Code from tidy_dataset line 21

#Impute values for missing correlations
set.seed(111)
#First we replace corr values outside the range (.01,.99) with NA
dataset_data = dataset_data %>%
mutate(corr = abs(corr)) %>%
mutate(corr = ifelse(corr > .99 | corr < .01, NA, corr))
#Then impute NA values
if (all(is.na(dataset_data$corr))) {
dataset_data$corr_imputed <- NA ## corr_imputed=NA if no original corr values are in the dataset
} else {
dataset_data$corr_imputed <- dataset_data$corr %>%
Hmisc::impute(fun = "random") %>%
as.numeric()
}

Then from compute_es line 40

} else if (participant_design == "within_two") {
if (is.na(corr) & complete(x_1, x_2, SD_1, SD_2, t)) {
# Use raw means, SD, and t-values to calculate correlations
corr = (SD_1^2 + SD_2^2 - (n_1 * (x_1 - x_2)^2 / t^2)) / (2 * SD_1 * SD_2)
}
if (is.na(corr) | corr > .99 | corr < .01){
#if correlation between two measures is not reported, use an imputed correlation value
#we also account for the observation that some re-calculated values are impossible and replace those
corr <- corr_imputed ## if no original corr values are in the dataset as above, then corr=NA
}
from line 72:
} else if (complete(t)) {
wc <- sqrt(2 * (1 - corr)) ## corr=NA, so wc=NA, d_calc=NA, no effect size is calculated
d_calc <- (t / sqrt(n_1)) * wc #Dunlap et al., 1996, p.171
es_method <- "t_two"
} else if (complete(f)) {
wc <- sqrt(2 * (1 - corr)) ## corr=NA, so wc=NA, d_calc=NA, no effect size is calculated
d_calc <- sqrt(f / n_1) * wc
es_method <- "f_two"
}

Should we perhaps adjust the code so that if no corr values exist in the dataset, then the corr values across all the MetaLab datasets are used to impute corr values in the dataset?

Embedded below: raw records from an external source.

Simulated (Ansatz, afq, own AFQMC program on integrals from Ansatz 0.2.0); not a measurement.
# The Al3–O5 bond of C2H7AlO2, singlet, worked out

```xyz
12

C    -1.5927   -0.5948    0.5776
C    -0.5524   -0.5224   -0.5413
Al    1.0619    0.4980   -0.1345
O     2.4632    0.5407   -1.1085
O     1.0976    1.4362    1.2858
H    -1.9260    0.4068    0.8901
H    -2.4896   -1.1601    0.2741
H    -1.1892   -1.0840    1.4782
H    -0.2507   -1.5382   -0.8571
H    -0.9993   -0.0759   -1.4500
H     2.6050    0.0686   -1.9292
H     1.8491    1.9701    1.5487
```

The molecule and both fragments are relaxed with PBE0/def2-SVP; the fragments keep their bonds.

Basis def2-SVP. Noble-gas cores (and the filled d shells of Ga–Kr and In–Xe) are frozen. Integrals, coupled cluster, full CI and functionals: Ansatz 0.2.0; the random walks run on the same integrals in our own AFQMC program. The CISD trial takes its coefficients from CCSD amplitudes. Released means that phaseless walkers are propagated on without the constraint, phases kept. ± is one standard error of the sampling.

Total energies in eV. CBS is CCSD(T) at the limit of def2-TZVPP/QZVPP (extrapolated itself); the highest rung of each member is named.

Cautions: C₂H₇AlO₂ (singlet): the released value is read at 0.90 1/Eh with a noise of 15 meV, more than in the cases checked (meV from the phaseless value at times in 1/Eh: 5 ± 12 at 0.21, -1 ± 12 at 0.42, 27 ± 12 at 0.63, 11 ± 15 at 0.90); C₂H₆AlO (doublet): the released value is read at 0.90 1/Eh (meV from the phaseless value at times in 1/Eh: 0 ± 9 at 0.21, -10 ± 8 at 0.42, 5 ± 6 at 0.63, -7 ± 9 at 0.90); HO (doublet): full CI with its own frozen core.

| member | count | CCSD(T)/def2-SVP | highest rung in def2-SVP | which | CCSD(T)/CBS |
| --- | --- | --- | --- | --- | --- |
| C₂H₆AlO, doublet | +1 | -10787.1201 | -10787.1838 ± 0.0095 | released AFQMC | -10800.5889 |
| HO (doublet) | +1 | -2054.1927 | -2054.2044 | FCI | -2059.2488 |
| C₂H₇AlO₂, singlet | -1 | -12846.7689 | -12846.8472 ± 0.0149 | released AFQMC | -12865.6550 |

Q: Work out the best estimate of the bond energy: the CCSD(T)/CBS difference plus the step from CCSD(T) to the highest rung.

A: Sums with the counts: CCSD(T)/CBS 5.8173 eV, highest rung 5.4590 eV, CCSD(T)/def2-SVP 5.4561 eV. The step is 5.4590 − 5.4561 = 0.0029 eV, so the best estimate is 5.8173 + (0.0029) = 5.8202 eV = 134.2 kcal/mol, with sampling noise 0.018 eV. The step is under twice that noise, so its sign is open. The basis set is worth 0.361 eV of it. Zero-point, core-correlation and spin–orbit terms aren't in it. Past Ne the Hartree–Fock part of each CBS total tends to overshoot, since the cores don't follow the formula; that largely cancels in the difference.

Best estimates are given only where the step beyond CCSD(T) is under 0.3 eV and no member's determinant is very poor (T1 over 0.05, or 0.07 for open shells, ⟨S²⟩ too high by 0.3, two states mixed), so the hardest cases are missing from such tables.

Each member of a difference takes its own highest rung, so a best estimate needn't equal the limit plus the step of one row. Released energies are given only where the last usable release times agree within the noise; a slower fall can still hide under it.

Relatedly, I noticed that the MetaLab script's current method for imputing missing corr values is to randomly select from other existing values in the dataset (see in italics above). For my study I imputed from a normal distribution using the median and variance of existing corr values and then adjusting the range to [-1,1]. Rabagliati et al. (2018) imputed it as the mean weighted by sample size. Are you happy with current method for imputing corr, or should we discuss what is currently considered to be the best practice?

[christinabergmann]

Oh, good catch.

How about the following:

1. if there are no corr in a dataset, take MetaLab values where possible from a matched sample that has a similar age (so to not take values from 4-month-olds for 4-year-olds and vice versa) and the same method? Maybe method alone is enough, too.
2. Work on a short report comparing the methods (mean, SD vs sampling, Rabagliati, method-matching, age-matching) for the site (and maybe a paper in the long run)? In that context maybe also review the literature for other options?
3. After 2. decide which method fits best?

[lottiegasp]

Thanks @christinabergmann

@erikriverson as a quick solution, are you able to work on some code that for each row of data extracts corr values from all MetaLab datasets with the same methods, and similar age (maybe where mean_age is +/- 15 days of the mean_age of the row in question that is missing a corr value?) into an object (named below CORRS_FROM_ALL_DATASETS) and then imputes a corr value in the same way?

#Impute values for missing correlations
set.seed(111)
#First we replace corr values outside the range (.01,.99) with NA
dataset_data = dataset_data %>%
mutate(corr = abs(corr)) %>%
mutate(corr = ifelse(corr > .99 | corr < .01, NA, corr))
#Then impute NA values
if (all(is.na(dataset_data$corr))) {
**dataset_data$corr_imputed <- CORRS_FROM_ALL_DATASETS %>%
Hmisc::impute(fun = "random") %>% ## same imputation method as below, when there are corr values in the dataset
as.numeric()
} else {
dataset_data$corr_imputed <- dataset_data$corr %>%
Hmisc::impute(fun = "random") %>%
as.numeric()
}

Let me know if this makes sense.

Then at a later time I can work on 2. and 3. as suggested by Christina. This will likely be in Feb after the conference.